On the same day the New York Times labels Djamila Bouhired a "terrorist wife" in their obituary for Jacques Verges, one of the most influential and intellectual lawyers in French history.

The medias enthusiasm to coddle up to the government and military is a dangerous development.


Grunwald's bio from Time. - "Michael Grunwald is TIME's senior national correspondent. Before coming to TIME, he spent nearly a decade at the Washington Post, where he served as a congressional correspondent, New York bureau chief, essayist and national investigative reporter. Grunwald has also written for the Boston Globe, The New Republic and Slate among many other publications, and is the recipient of the George Polk Award for national reporting, the Worth Bingham Prize for investigative reporting and the Society of Environmental Journalists award for in-depth reporting. Raised in Greenvale, N.Y., Grunwald holds a B.A. from Harvard College. He lives in Miami."

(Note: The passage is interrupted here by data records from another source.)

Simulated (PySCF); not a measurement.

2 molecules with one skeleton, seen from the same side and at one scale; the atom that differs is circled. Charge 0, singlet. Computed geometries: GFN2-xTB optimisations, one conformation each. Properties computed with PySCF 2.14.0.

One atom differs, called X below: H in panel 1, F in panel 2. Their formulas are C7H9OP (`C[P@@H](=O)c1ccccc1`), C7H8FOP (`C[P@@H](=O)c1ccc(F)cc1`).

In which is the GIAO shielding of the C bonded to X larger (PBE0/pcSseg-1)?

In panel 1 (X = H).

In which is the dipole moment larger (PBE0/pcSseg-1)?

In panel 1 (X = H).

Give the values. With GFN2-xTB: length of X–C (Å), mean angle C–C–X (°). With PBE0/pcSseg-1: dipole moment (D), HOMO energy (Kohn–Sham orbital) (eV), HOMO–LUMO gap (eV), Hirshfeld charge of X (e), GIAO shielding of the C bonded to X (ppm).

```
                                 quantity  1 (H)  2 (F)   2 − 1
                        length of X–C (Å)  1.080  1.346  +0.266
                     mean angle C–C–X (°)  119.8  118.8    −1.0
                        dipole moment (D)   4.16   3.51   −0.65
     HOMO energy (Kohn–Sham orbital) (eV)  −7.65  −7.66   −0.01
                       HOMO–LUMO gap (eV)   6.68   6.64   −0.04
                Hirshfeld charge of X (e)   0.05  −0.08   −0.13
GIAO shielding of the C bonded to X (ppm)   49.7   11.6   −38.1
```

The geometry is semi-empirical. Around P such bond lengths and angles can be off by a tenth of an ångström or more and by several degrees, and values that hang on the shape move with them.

This guy belongs on Drudge or Fox, or better yet, AM radio.


Hardly. He belongs on MSNBC or The Huffington Post. He's a very far left guy, and since Obama has come into office, Grunwald now describes himself as an unabashed "statist".

It honestly shocks me that people as smart as HNers can't see that Fox News and MSNBC are two sides of the same ridiculous coin.


I have noticed that in many countries, the big 'left wing' newspaper and the big 'right wing' newspaper is owned by the same company.


One of the things that repeatedly bothers me about this entire situation is the continuous use of the words "foreign" and "foreigner", from all camps discussing this.

Since when did it become acceptable to be so outright xenophobic? I mean, it's tantamount to the way that "Ausländer" ended up being used.

This "us and them" balkanisation of the entire American mindset is dangerous. It is wrong to think of America as "all of the world that matters", and everything outside of America as simply "foreign", and therefore unimportant and to be treated as America sees fit.


Xenophobia seems like a deeply seated part of the American culture. We started out in an 'us versus them' scenario against our british rulers, then went on to subjugate and oppress various minority cultures that were supposed to be welcomed here. Not to mention the natives who lived on this continent in the first place...


I suspect that many countries have 'us vs them' struggles in their past. Surely the US is not unique in this regard?


Sure, but we have them right now, not just in our past, which is the real problem. Look at Arizona's behavior towards minorities, for example, or stop-and-frisk in NY, or the severe disadvantages African American children grow up under in places like Oakland.

Xenophobia is still a very real part of american culture, just like sexism - even if things are better than they were a hundred years ago. It's a long, difficult uphill climb.


And the US is not unique in its xenophobia either.


I would disagree with your comments in that they paint current culture with brush from multiple centuries ago. Not that more recent xenophobia examples don't/can't exist but I wouldn't give them the primary effect. Especially for moderns mostly descended from folks who immigrated a century or so ago, long after all that stuff happened. And in modern culture the average poorly educated fool can barely tell the difference between Columbus and the Pilgrims.

My suggestion is its more likely to be stereotypical modern american rebellion. Give them freedom of religion, they rebel by becoming hard core fundamentalists. Give them economic opportunity and freedom and they rebel by turning themselves into cubical drones enslaved to bank loans. Give them free libraries and schools and they rebel by embracing ignorance as a chosen lifestyle. Give them freedom of the press from govt interference and at least some rebellious throwbacks will demand drone strikes against anyone opposed to oppressive programs.

Its a pretty effective stereotype. If you give an American something like XYZ, then you can pretty well assume dominant cultural desire will be for the opposite ABC as their natural first response. Logically weird, but observation proves it to be true in most cases.


Xenophobia is the ugly side of strong ties. Any group that is closely knit will become outright xenophobic towards "Outsiders". It's how Oxytocin[1] works.

[1]http://en.wikipedia.org/wiki/Oxytocin


You can mostly blame our leaders and media for this. And the crappy working class economy, large number of immigrants and globalization for the rest.